Villa de Jardines Association v. Flagstar Bank (CA2 4/22/11)

An example of Rule 11 sanctions.

A homeowners’ association sued to foreclose its lien for, apparently, unpaid assessments on several lots. This appeal concerns banks that held first deeds of trust on some of the lots. The trial court granted them summary judgment because the statue specifically gives first deeds of trust priority over homeowners’ assessments. The court awarded Rule 11 sanctions. The homeowners filed motions for reconsideration and new trial, which the court denied. The homeowners appealed.

Substantively, they argued (again apparently; we never complain about terse opinions but since this one is sixteen pages long it’s hard to figure why the facts and issues are so briefly stated) that “first” deed of trust simply means recorded before their liens. The court says that it can’t mean that since the prior sentence of the statute already gives priority to all chronologically prior liens. The association then argued that the judgment was too broad because it covered lots the banks had no interest it. The court says that the argument is “confusing,” which may explain why the court’s explanation of it lacks crystalline clarity, but the court says that’s not what the judgment means.

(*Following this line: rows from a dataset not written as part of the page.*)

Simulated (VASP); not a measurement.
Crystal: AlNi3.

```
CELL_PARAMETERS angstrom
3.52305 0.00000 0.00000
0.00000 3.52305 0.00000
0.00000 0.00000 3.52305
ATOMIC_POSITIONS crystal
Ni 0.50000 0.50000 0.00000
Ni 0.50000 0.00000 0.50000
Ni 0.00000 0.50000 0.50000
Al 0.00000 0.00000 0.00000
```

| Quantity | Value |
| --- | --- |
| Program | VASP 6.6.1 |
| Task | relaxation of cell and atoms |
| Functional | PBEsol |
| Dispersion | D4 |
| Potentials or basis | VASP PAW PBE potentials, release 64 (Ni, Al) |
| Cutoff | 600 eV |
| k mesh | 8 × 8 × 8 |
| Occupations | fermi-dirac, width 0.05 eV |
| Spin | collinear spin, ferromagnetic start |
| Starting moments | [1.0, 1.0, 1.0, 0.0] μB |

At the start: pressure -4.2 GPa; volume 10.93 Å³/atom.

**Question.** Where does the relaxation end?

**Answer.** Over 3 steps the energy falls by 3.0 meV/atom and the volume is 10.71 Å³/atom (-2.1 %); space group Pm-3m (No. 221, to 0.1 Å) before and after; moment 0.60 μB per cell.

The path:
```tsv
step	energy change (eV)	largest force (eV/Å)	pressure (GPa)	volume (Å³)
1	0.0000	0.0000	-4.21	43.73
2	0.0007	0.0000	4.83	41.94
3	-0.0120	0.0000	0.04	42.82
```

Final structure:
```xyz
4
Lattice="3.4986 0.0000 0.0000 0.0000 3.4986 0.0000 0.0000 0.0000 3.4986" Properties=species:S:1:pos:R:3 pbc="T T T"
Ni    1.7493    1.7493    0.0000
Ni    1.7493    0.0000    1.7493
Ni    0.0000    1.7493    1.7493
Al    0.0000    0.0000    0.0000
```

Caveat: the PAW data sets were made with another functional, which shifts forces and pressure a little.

In awarding sanctions the trial court found no basis for arguing that homeowners’ assessments took priority over first deeds of trust. The association argued that no precedent ruled out its statutory argument and that its title report said it had priority. As to the statute the court says that the argument was contrary to plain language; although the association’s brief used the “extend, modify, or reverse controlling law” argument the association had never suggested below that that’s what it was trying to do nor even, it seems, that the statute was uncertain enough to allow any such thing. And a title report does not “trump the law of the state.” (This is a useful reminder to those who don’t know or haven’t thought of it this way that title reports are a) not infrequently wrong and b) merely insurance policies against happenings that, as conditioned by policy language, occur with every third passing of Halley’s comet.)

Regarding the motion for new trial, the association had tried to amend it at oral argument. The trial court at first denied that, then told the association to file something in writing within five days, then – announcing that it had in the interim read the rule – ruled before the association could do so. The Rule (59) says that motions for new trial must be in writing and can be amended at any time before the ruling. The Court of Appeals says that allowing oral amendments would undermine the requirement of a writing. It also says that the trial court’s changing its mind wasn’t prejudicial because its minute entry said that the court had reviewed the entire file on its on initiative and found no error.

We were buying this opinion – until that last part. The trial court tells a guy he has five days to file, double-crosses him, but that’s okay, no error here – because the trial judge said so himself. On the other hand, context is everything; the association’s performance to that point hadn’t earned it the benefit of much doubt.